You may have noticed that it rained a lot last week. I think it actually rained every day, as I worked outside in it quite a bit. I don’t know about you, but when it rains that much, I try and think of all the good things that will come from it, instead of just focusing on the fact that I can’t seem to dry out. And while it’s good to think of these benefits to the rain, sometimes there are negative results that may never occur to you. Now, the obvious negative effects are flooding, power outages, trees down and lots of mud, among others. But last Thursday morning, Mikey and I encountered something that I had never thought about!
The morning started out as any other morning in Explore The Wild: We threw food to the bears from on top of the cliff while making our way to ETW (the area where ETW is built used to be a large rock quarry, so our bear and wolf exhibits both have rock cliff in them), and then we stopped at lemurs to clean the glass at Inside Viewing, check on the lemurs, and check the temperatures in the house. Then we made our way over to the wolf exhibit to check on our male wolf and walk the fence. We walk our wolf fence daily to make sure there is no digging, no breaks in the fence, or tree limbs on top of the fence. We checked the electric fence first to see what it was reading. This is good to do before you walk the fence, so that you know to look for something wrong if the voltage is reading lower than normal. On this particular morning, the fence was reading “zero”. It’s pretty normal for our fences to read lower than normal when it’s been raining, but it should never read zero. So Mikey and I set off to find the source of the problem. It didn’t take us long to find, as we rounded the corner to the fence by the holding cages and were stopped in our tracks by a large rock slide that had occurred overnight. No doubt, the slide was brought on by a combination of the natural effects of erosion, and the large amount of rain that we had received throughout the week.
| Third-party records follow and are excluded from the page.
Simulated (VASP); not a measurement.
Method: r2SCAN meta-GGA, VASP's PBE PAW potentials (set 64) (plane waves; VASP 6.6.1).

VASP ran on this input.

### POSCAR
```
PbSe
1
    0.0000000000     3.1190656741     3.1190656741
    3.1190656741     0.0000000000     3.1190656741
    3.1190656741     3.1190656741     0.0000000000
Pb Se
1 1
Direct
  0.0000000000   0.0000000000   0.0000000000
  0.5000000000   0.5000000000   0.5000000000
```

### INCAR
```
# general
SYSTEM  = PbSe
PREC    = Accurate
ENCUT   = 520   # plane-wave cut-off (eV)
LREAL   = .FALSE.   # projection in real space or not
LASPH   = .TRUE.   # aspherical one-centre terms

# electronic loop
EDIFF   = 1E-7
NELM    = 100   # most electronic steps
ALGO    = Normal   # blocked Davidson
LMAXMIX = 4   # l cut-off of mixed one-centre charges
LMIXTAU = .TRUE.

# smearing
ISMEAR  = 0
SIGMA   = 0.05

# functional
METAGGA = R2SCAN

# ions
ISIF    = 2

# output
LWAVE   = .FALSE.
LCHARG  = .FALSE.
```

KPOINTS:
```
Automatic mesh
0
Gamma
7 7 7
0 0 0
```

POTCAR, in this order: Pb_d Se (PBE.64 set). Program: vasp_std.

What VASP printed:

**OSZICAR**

Although it’s not a good thing that we had a rock slide fall on our wolf fence, I must admit that it was an impressive display of geology at work. I also couldn’t help but think to myself that we prepare for all sorts of disasters with our job, but never once had we trained for a large rock slide. It just goes to show that you never know what to expect in this line of work!
So Mikey and I started to assess the damage: there were large rocks leaning on the fence, and the fence was bowed in, but it was still intact and the wolf was safely contained in the exhibit. So what was causing the fence to short out? We kept looking, and soon found the problem. There was a spot where the fence was being pushed in so much by the large rocks that it was touching the electric wire and causing the short. I radioed Sherry and explained the situation to her, and she promptly came down to assess the slide with her own eyes. Mikey and I finished walking the fence to make sure there were no other issues, and then stayed with Sherry while she devised a plan of action. Of course, the first thing to do was get the rocks off the fence. Some of our awesome exhibits guys were called and they drove the Bobcat over to help move the large rocks easier. Anything that could be moved by hand was done so. Although the rocks were still in large chunks, they were literally crumbling as they were being picked up. So for some of the larger rocks, the facilities guys broke them down with a sledge hammer first.
It took the majority of the morning, but the exhibits guys did an excellent job of moving all the large rocks off the fence. Mikey and I had to take care of shoveling away some smaller stuff, and then hosing all the dirt and small rocks out of the holding pen in order to check the very bottom of the fence. Everything was still intact, even if it looked a little battered and bowed in. The electric fence also started working again, so we were fine. But it made for an interesting morning on a day that started out “normal”!